Electronic Arts’ next Need for Speed game, Need for Speed Unbound, takes street racing fans to a new open-world city called Lakeshore and features a heavily stylized look. Need for Speed Unbound will be available for PlayStation 5, Windows PC, and Xbox Series X, when it launches Dec. 2, the publisher announced Thursday.
Need for Speed Unbound promises 4K, 60 fps racing. Players will be able to race offline in a single-player campaign, or online with cross-platform multiplayer, as they race, collect, upgrade, and customize streetcars that EA boasts are “the most realistic looking cars in the franchise’s history.”
According to a news release from EA, Need for Speed Unbound will layer on graffiti-inspired visual and sound effects as players race through Lakeshore. Given that this is illegal street racing, players will build up heat and will need to outsmart Lakeshore’s police force, earning “big rewards or even bigger consequences for getting busted.” EA promises hundreds of cosmetic items, including “exclusive licensed gear from some of the world’s pioneering fashion innovators and custom automotive gear companies.”
Need for Speed Unbound features music and creative input from rapper A$AP Rocky and his AWGE creative agency. A$AP Rocky appears in-game as the leader of a faction called the Takeover Scene, which is home to a replayable “precision driving mode” that emphasizes style over speed and a mechanic wherein players try to claim areas of Lakeshore for themselves.

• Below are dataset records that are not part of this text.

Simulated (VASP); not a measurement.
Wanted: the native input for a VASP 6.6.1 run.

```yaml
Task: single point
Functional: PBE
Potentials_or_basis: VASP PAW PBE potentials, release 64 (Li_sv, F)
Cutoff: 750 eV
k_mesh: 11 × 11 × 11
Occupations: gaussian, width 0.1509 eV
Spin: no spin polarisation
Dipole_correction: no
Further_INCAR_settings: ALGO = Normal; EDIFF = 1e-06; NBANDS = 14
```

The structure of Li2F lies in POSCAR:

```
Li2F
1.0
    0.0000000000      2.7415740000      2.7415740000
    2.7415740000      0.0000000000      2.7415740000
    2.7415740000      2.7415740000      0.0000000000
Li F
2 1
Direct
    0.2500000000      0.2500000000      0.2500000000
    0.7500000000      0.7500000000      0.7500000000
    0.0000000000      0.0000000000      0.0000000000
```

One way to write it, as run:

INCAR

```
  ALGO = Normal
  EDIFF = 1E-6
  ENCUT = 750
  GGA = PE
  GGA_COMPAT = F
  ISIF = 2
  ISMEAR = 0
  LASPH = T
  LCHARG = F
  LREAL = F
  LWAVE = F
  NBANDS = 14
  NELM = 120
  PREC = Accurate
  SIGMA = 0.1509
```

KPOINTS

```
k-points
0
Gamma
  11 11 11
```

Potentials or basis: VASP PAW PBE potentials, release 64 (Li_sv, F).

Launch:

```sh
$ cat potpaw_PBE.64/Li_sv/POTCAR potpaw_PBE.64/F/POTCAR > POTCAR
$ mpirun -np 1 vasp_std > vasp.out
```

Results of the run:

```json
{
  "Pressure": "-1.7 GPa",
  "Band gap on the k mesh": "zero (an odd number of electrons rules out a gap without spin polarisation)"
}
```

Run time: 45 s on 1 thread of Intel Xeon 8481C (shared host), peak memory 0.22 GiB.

Need for Speed Unbound is for current-gen console platforms and PC only, and carries a next-gen price tag: The racing game costs $69.99 for its standard offering, and a deluxe “Palace Edition,” named for its association with Palace Skateboards, includes exclusive content (four custom cars, a clothing pack, driving effect, decals and license plate, character pose and banner artwork) for $79.99.
Developed by Criterion Games (which includes Codemasters Cheshire, which EA acquired in 2021), Need for Speed Unbound was originally envisioned for a 2021 launch, until EA assigned Criterion to support EA DICE with last November’s Battlefield 2042.
The Need for Speed franchise was sent back to Criterion Games after 2019’s Need for Speed: Heat, the last of three titles developed by the now-dissolved Ghost Games. None of the three generated the kind of critical or commercial reception that Criterion’s Need for Speed: Hot Pursuit (in 2010) or 2012’s Need for Speed: Most Wanted delivered.
Over the past 10 years, Criterion Games has mainly been known for supporting DICE on Battlefield 5, Battlefield 2042, and Star Wars Battlefront 2. Its most recent racing titles were the 2018 remaster of the open-world classic Burnout Paradise, and a 2020 remaster of Hot Pursuit.